Free ITIL Training

Any template, anything Visio-flavoured, anything that might prove useful for meetings, documentation – I snaffle it and put it somewhere safe.

Freebie ITIL material, however, is a different beast.  There are things out there if you look, some useful, somewhere one might have to be a bit more creative, but there is stuff out there.
Free ITIL Training

There is no getting away from the fact the ITIL books and initial training costs money.  So to stumble across a free ITIL training overview merited a look.

First up – you cannot get away from this, you HAVE to register for most of the freebie-offers.  If handing over a decent, credible email is not your cup of tea, then this quest is not for you, traveller.

The prospect of a two-hour ITIL “taster” came to me through an e-newsletter from The ITIL Training Zone and I settled down to run through the training.

The Free ITIL Training course does require an email to access it, which will need verification, and will come back your ID and password, within a matter of minutes.
Registering

You are asked if you are a total beginner, someone who has Foundation certification, or if you are an expert (on the first pass) and then takes you to the course.  I logged in again to see if it changed the presentation depending on what you pick, but didn’t see the options again, so maybe this is more for analytical purposes.

It would be fascinating to see what the spread of participants are.
The course itself

The layout appears on the right and is broken down to handy links so you can just dip into what you want if you need to.
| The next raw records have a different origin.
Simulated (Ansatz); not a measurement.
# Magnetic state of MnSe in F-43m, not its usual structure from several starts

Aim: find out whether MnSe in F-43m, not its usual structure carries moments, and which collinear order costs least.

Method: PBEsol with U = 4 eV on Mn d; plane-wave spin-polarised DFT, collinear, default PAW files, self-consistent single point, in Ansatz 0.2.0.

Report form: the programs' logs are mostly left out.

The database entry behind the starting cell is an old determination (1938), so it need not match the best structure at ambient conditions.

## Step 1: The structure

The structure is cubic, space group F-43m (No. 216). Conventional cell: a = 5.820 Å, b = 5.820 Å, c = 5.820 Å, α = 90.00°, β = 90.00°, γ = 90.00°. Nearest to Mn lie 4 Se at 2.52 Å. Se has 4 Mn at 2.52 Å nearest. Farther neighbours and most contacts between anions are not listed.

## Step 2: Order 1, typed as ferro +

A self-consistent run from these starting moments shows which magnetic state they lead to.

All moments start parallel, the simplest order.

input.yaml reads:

    Introduction – The first bit covers a lot of probably the least useful bits of ITIL training in ANY course, if I am being honest – the history of ITIL. But it constantly asks the user to imagine how everything that is being taught relates to your own environment, putting it in context from the start. It introduces the concept of a case study that you follow throughout the course as well.
    The core books – This is maybe the most daunting bit – there are lots of sections to go through, but they are in smallish chunks of around 6-10 minutes, and can be paused.
    The last bit – With the case study that you follow throughout the course, and examples of real cases, the course constantly reiterates that you need to look at the wider piece and understand how it can help you in your organization.

What I liked

It’s nice and concise and it covers the details that you need.

It is worth noting that it doesn’t go through all the processes in Transition, and with good reason – this is a FREE taster to give people the basics of ITIL ahead of maybe doing the courses for real.

Maybe because I have worked across a range of roles, I can look across the piece and understand the larger end-to-end picture.  It constantly reiterates the approach of applying what you are being told to your own organisation.

People approaching ITIL education in general need to be of a mindset that it is a journey and not a quick-fix.
What people might NOT like
Globalisation

The first company I worked for was a multi-national corporation, centred in the US and the majority of our online training is produced in the US.  I have absolutely NO issue with hearing an American voice, but I have been on courses where people whine about Americanisms (there’s always one!).

Globalisation is prevalent in our industry and if this is an issue for you then perhaps this is not the course for you (or dare I say it the industry for you!)
Implementing ITIL

One of the things that always amuses me from trawling the Linked In groups is the sharp responses to queries about:

    “I want to implement ITIL… give me x, y, z”

You will invariably see people slap that down with:

    “You do not implement ITIL, you adopt, adapt, create and define policies and processes and deploy an ITSM tool to enforce, etc”

The course validates this phrase with talking about the processes and how they interact, and again this is an introduction to the basics.

And above all, it mentions the “journey” that you take in Service Management, which is often the answer given to the “implement ITIL” queries – so I think the course makes that distinction as you delve into it.

For beginners – this is in terms they understand – but would be interesting to see if more advanced courses still talk in those terms, or whether they make the “adopt/adapt/journey” distinction.
ITIL Lite – free or chargeable?

This is a taster course for offerings run by a training company – and there are links to a more formal corporate targetted ITIL Lite course on their website.

The benefit is, understandably, no additional marketing and links.

Just to reiterate – I am reviewing the completely free, ads-and-all version.
Would I recommend this?

I would definitely point people starting out in ITIL at this course, and in fact chatted to someone at a Regional itSMF UK seminar about this very course as an awareness starter for their staff.  They had also looked at it, so it is getting known as a key free resource.

A much respected ITAM colleague asked me whether it was worth their going for their ITIL certification, concerned about learning.  Unfortunately there is no short cut or free ride to the certification, but I would certainly point them at this for the basics, and leave them to make their mind up as to whether to go any further.

Calling it a report really does not do it justice – it is the course material in its own right – showcase it as such, and maybe make this a core part of the ITIL Lite branding.

All in all this is a great introduction to ITIL for people thinking about certification, or getting people up to speed with the terminology.